Loss and damage migration refers to population movements caused by climate change impacts that communities can no longer adapt to or absorb — the "residual" harm that remains after mitigation and adaptation have been exhausted. The concept sits at the intersection of climate policy and migration governance, drawing its name from the UN Framework Convention on Climate Change (UNFCCC) workstream on loss and damage.
The idea entered formal climate diplomacy through the Warsaw International Mechanism for Loss and Damage (WIM), established at COP19 in 2013. Human mobility was explicitly recognised as a thematic area, leading to the creation of the Task Force on Displacement (TFD) under the 2015 Paris Agreement decision text (Decision 1/CP.21, paragraph 49). The TFD's mandate is to develop recommendations for averting, minimising, and addressing displacement linked to climate change.

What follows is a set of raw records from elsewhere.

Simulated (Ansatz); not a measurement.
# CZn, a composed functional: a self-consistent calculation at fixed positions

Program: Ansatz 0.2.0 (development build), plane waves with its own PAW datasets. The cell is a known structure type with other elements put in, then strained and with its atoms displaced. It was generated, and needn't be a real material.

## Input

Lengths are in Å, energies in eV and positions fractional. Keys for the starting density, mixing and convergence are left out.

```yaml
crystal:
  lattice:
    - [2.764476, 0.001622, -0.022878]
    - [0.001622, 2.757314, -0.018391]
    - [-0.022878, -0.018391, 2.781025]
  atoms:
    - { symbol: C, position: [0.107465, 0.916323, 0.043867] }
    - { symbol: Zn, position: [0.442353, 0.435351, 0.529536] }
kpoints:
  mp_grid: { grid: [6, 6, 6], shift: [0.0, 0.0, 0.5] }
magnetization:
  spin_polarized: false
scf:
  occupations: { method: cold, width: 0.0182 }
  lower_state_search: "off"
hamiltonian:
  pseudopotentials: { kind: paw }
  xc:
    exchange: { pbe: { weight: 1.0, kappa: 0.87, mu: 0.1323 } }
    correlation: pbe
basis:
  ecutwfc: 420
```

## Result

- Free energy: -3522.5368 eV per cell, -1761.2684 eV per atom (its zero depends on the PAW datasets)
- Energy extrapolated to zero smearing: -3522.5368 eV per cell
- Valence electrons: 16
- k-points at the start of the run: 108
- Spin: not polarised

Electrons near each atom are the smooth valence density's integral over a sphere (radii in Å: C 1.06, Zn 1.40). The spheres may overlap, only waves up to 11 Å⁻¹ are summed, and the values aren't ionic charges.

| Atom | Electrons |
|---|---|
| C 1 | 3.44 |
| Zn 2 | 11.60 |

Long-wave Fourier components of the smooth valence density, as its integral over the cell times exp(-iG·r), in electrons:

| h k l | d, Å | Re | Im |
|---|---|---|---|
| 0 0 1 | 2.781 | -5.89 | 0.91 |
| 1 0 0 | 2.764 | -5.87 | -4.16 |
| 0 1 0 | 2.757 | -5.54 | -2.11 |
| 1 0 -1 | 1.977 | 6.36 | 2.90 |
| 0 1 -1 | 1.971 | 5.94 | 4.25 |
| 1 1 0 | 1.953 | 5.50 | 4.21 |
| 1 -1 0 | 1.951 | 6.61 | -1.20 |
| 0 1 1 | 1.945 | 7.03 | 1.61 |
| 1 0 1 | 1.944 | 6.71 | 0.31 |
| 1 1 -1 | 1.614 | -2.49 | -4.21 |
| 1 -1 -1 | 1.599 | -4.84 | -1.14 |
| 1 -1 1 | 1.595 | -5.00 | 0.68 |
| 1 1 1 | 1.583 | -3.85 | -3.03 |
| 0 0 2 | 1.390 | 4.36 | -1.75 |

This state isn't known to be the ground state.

Loss and damage migration covers a spectrum:
- Sudden-onset displacement from cyclones, floods, and wildfires.
- Slow-onset movement linked to sea-level rise, desertification, salinisation, and glacial retreat.
- Planned relocation of communities whose territories become uninhabitable.
- Trapped populations — people who cannot move despite needing to, also recognised in the loss and damage discourse.
A central political question is whether financing under the Loss and Damage Fund, agreed at COP27 (2022) in Sharm el-Sheikh and operationalised at COP28 (2023) in Dubai, should cover mobility-related costs such as relocation, livelihood reconstruction, and cross-border protection. Small Island Developing States (SIDS), the Least Developed Countries (LDC) Group, and the V20 have pushed hardest for inclusion.
The term is contested. It is distinct from "climate refugees" — a label without legal standing under the 1951 Refugee Convention — and overlaps with concepts in the Global Compact for Safe, Orderly and Regular Migration (2018) and the Nansen Initiative's Protection Agenda (2015). Researchers caution against framing all climate mobility as loss, since migration is also a legitimate adaptation strategy.
Example
In 2022, the government of Tuvalu began digitising its territory and pursuing legal recognition of statehood after submergence, citing loss and damage migration as central to its diplomacy at COP27.
Frequently asked questions
No. 'Climate refugee' has no basis in the 1951 Refugee Convention, while loss and damage migration is a policy framing under the UNFCCC referring to mobility caused by climate impacts beyond adaptation limits.